Linux printf funny

- P
- Paul Burke
  
  Contact options for registered users
posted
17 years ago

Tue, Feb 27, 2007 12:42 PM

I'm converting an application from Windows console to Linux, and the changeover has gone remarkably easily (considering that I know very little about Linux), until now.

No problem installing GCC, KDevelop, FTDI USB drivers, remarkably few changes to recompile the code... but printf fails after about half-a-dozen calls. A float value prints as "nan"- not a number I asume, rather than what I eat with an Indian takeout. This value is computed from two int values (actually a weight and a tare reading) and multiplied by a scale factor (1.0 for the tests).

The funny thing is that I can't see anything different about the weight or the tare value between instances that print and those that fail. There is the expected one-or-two bits wobble in the weight reading, but the values only oscillate between plus and minus one relative to the tare. Once it fails, it seems to be sticky- it doesn't recover even when the readings are identical to before the nan.

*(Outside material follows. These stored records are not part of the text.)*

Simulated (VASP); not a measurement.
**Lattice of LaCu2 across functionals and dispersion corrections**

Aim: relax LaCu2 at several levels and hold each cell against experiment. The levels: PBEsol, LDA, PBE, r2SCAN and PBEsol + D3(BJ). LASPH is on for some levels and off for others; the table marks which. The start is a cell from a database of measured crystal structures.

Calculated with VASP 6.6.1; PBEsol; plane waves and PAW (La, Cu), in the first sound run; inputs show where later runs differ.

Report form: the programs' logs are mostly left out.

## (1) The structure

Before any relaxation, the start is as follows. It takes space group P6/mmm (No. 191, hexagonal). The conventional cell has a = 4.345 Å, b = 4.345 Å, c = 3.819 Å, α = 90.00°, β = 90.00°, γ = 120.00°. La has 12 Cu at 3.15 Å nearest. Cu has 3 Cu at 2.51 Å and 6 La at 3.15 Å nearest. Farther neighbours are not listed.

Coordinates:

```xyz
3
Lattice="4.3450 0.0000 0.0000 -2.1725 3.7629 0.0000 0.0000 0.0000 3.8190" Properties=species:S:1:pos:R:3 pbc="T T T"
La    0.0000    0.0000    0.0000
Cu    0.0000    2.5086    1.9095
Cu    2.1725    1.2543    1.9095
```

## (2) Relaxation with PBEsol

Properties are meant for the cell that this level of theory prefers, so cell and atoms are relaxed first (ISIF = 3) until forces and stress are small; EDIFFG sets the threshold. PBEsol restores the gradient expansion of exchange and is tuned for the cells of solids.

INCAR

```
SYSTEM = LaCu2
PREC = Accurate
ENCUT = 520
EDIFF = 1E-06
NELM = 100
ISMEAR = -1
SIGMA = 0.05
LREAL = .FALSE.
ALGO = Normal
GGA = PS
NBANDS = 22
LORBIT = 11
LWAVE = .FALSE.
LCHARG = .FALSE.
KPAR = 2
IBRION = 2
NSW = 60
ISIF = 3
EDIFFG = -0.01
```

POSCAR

So, please you Linux/ GCC experienced people- what absolutely basic item of knowledge am I lacking?

Paul Burke

- S
- Stef
  
  Contact options for registered users
Vote on answer
posted
17 years ago

Tue, Feb 27, 2007 1:13 PM

Is this a win32 console application or an old DOS application?

It does not sound like a windows/linux problem, but more like a programming error. So please show us the code.

I know I found some errors in old DOS (turbo C) test programs when I ported them to new versions of compilers (windows or linux). These programs worked normally using the old compiler but failed using a newer one. All the errors where my own (beginners)fault: uninitialized vars, wrong format specifiers, near/far pointer stuff etc.

--
Stef    (remove caps, dashes and .invalid from e-mail address to reply by mail)

- P
- Paul Burke
  
  Contact options for registered users
Vote on answer
posted
17 years ago

Tue, Feb 27, 2007 1:22 PM

It was W32 console, compiled with VC++6.

#include #include #include #include #include

#include "WinTypes.h" #include "ftd2xx.h" #include "ADC.h"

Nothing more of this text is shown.